I am a product of the sixties. Mine is a sixties sensibility, reflecting on the media of the millennium from a low to middlebrow point of view. It’s the viewpoint of an artist more than that of a critic, of someone who, like Pollock trying to recreate the body language that produced a Mondrian, needs to feel in his bones where the maker is coming from.
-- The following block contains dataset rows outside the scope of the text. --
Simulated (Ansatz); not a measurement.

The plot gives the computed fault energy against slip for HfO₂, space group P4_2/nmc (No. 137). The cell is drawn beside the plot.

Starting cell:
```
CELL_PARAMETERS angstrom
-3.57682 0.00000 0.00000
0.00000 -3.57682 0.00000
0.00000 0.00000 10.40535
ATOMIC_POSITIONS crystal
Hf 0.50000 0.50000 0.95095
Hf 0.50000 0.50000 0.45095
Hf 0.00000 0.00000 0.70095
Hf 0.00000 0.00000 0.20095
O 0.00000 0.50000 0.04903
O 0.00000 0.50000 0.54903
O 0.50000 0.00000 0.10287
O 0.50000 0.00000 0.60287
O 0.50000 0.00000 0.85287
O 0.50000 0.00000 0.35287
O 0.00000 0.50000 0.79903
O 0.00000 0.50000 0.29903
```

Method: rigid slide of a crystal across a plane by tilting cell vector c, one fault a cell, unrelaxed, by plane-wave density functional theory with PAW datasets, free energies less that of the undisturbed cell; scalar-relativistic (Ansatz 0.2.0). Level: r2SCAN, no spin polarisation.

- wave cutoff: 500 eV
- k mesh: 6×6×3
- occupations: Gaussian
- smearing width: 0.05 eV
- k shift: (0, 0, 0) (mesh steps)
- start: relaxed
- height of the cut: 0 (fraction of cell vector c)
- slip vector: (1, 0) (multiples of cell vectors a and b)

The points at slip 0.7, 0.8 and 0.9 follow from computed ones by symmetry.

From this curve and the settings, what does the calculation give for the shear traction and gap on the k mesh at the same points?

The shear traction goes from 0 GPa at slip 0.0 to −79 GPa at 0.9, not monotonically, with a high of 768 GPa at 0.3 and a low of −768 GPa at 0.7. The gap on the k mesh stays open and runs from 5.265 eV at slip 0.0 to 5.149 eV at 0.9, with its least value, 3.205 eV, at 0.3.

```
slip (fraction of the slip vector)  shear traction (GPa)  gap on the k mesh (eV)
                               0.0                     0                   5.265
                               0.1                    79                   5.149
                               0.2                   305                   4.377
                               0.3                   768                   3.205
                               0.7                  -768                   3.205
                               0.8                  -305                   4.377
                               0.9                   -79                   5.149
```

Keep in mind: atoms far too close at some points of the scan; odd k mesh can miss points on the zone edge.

It is the filmmaker’s task to make emotionally
moving films, the streamer’s task to provide emotionally moving streams of
films, the viewer’s task to seek out films that linger in memory and enrich their
life. It’s not enough to watch reality TV and sports, to listen to rap, country
or pop, to follow celebrities on Twitter and Instagram, to watch Tik Toks, and
to be up on the latest episodes of series like Game of Thrones (2011 - 2019),
that spectacular triumph of mise-en-scène over narrative. If you want to
get high and immerse yourself in the rich mise-en-scène
of Game of Thrones, just do it. But absorb the mise-en-scène
and the second unit-directed action. Don’t subject the narrative to a strip
search for significance or meaning. For me, Game of Thrones ended with
Daenerys Stormborn, The Unburnt, victorious. For one moment, thanks to CGI, she
is not like a dragon. She is a dragon. I don’t really remember or care to
remember what happened after that.
We have to paddle hard to reach the top of the oncoming
swell, before the wave breaks, swamping our little craft.